Monday, July 12, 2010

A Christian Nation

“America is, and was founded as, a Christian nation.”


In the need of certain people/groups in America to continually sow divisiveness and bigotry, statements such as the above have emerged as one of the latest lines of attack. This maneuver seems to come from either a fear of losing one’s own religious freedom and belief simply because others practice different beliefs, and/or the need to justify the correctness of one’s religious affiliation by making it dominant over others. Peaceful religious coexistence – i.e. “you go your way and I’ll go mine, but we do not have to adversely affect each other” – does not seem to be an acceptable option to these individuals. In this environment, one religious doctrine/affiliation is seen as needing to dictate public religious practices; political leaders need to be of a particular religious affiliation and agenda; mosques are not to be built because “that religion is evil and doesn’t worship my God” (i.e. “they” have no right to be in America); and one form of prayer and belief should drive our legal rulings (e.g. gay marriage, “God” in the Pledge of Allegiance, particular religious symbols on public tax-supported properties).

All of the above single-mindedness is set against the fact that 25-30% of Americans do not claim to be of the Christian faith; of those that do, this includes Christians of all denominations, with Roman Catholics holding at their traditional 25%, plus all of the various Protestant or independent Christian forms. Given the significant differences in dogma, ritual and practice among all of these Christian groups, and indeed even among groups within a particular parent denomination (along with their history of bigotry and violence towards each other), I am not even sure what version of Christianity an “all-Christian nation” would look like, or what Christianity’s unifying role could even be.

I have written about a number of these “religion in the public arena” issues in previous blogs. What disturbs me now is that the previous “America is a Christian nation” argument is now being advanced to a 2nd tier – “Our Founding Fathers created America as a Christian nation.”

No they did not. But to suggest that they did is pretty scary for America’s future as the Land of the Free for all who come here. If “Founding Father precedence” is allowed to become a justification for religious bigotry, then support for freedom of religion gets turned on its head. The promise of Freedom of Religion, one of our greatest gifts to human governance, has to then become a change of America’s constitutional intention, instead of fulfilling its original intention. So let us see if we can pull the rug out from under this subversive attack on religious freedom.

Recently, a longstanding friend forwarded to me a widely distributed email he received containing a copy of the Declaration of Independence, with a request for all readers to read it as part of the 4th of July observance. A very good idea. I replied to him that not only should people reread this marvelous document regularly, but they should also read the equally marvelous Constitution each September 17th, the anniversary of its signing. I also suggested that each should be read “not only for what they say, but also for what they do not say.” Because, for political advantage, both documents are continually misquoted and presumed to say many things that are nowhere to be found there.

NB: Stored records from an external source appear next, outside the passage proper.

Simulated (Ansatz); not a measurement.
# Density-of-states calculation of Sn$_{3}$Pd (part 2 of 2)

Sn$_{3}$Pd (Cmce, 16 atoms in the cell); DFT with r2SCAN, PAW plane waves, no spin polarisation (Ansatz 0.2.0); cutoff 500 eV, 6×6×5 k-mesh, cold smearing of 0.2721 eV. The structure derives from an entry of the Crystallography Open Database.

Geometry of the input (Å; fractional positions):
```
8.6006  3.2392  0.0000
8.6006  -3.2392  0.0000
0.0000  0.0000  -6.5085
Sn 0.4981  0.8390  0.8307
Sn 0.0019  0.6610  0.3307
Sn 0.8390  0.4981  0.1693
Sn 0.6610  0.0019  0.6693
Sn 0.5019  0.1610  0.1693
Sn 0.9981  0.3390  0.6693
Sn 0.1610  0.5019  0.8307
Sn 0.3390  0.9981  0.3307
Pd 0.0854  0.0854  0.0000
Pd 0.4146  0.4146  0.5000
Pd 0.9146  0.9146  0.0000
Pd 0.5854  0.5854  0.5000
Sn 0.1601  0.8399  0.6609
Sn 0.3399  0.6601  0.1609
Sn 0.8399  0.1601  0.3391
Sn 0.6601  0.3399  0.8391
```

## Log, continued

In the case of the topic at hand – America’s purported founding as a Christian nation – the realities are these:

1. In BOTH the Declaration and the Constitution, (including the 27 Amendments), the words “Jesus,” “Christian,” or “Christianity” are nowhere to be found. Not once. Nothing. Nor the mention of any particular religion, church or other religious figure.

2. In the Declaration, the word “religion” is nowhere mentioned. There are four references to a generic deity greater than our human existence, a deity attached to no specific religion in particular: “Nature’s God”; “Creator”; “Supreme Judge”; “Divine Providence.” These general terms are applicable to, and can be found in, most all religions (Christian, Judaism, Islam, Hinduism, etc.).

3. In the Constitution, the word “religion” is used twice, in both cases prohibiting a specific religion as a criterion of citizenship: Article 6 – No religious Test shall ever be required as a Qualification to any Office or public Trust under the United States; 1st Amendment - Congress shall make no law respecting an establishment of religion, or prohibiting the free exercise thereof. Pretty clear and pretty firm. The closest the Constitution comes to referencing any religious person is in the closing ratification date: Article 7 - the Seventeenth Day of September in the Year of our Lord one thousand seven hundred and Eighty seven – the conventional date format of the time.

How anyone can conclude that our two supreme founding documents established a specifically and exclusive Christian nation is beyond my understanding. Quite the opposite – in wording by both commission and omission, the attempt to remain unattached to any specific religious group seems much in evidence.

Some people also have a practice to lump the Founding Fathers into one homogeneous virtual person and mindset. Nothing could be further from the case. In almost all instances they did believe in some greater spiritual power, but they held different beliefs about how that power interacts with this world. Though they were all members of some Christian church, they held a range of religious views, affiliations and levels of engagement with their churches. From Congregationalist Samuel Adams’ religious fervor, to Jefferson’s more rationally-driven approach to religion, to Franklin’s evolving religious views, to Washington’s virtual silence on the subject. The Declaration of Independence and Constitution were products of intensive political negotiations and compromises among men of wide-ranging and strongly-held differing beliefs on questions of economics, politics, religion, and America’s destiny. But after their experience of the tyranny of kings and the negative consequences of a state church receiving political favoritism, they certainly shared a suspicion of unchecked government and politicized religion.

The Founding Fathers’ belief in a god and their affiliation with various religions did NOT translate into making their individual religious views into general law. Any more than Henry Ford created an Episcopal automobile, or Albert Einstein created a Jewish scientific theory, or Chief Justice John Roberts interprets American law from a Catholic directive. The Founding Fathers, in their collective wisdom, clearly understood that the only way to guarantee the right and security of any one faith was to allow equally for all faiths. To the preference of none, to the exclusion of none. Religion was to be left to home, church, synagogue, mosque, and monastery, not the workplace or the government office. Everyone to be free to adopt and practice his/her choice, in privacy or with their peers. They affirmed that quite clearly from the very beginning of this country. It seems that every now and then we must all speak up loudly to reaffirm it again.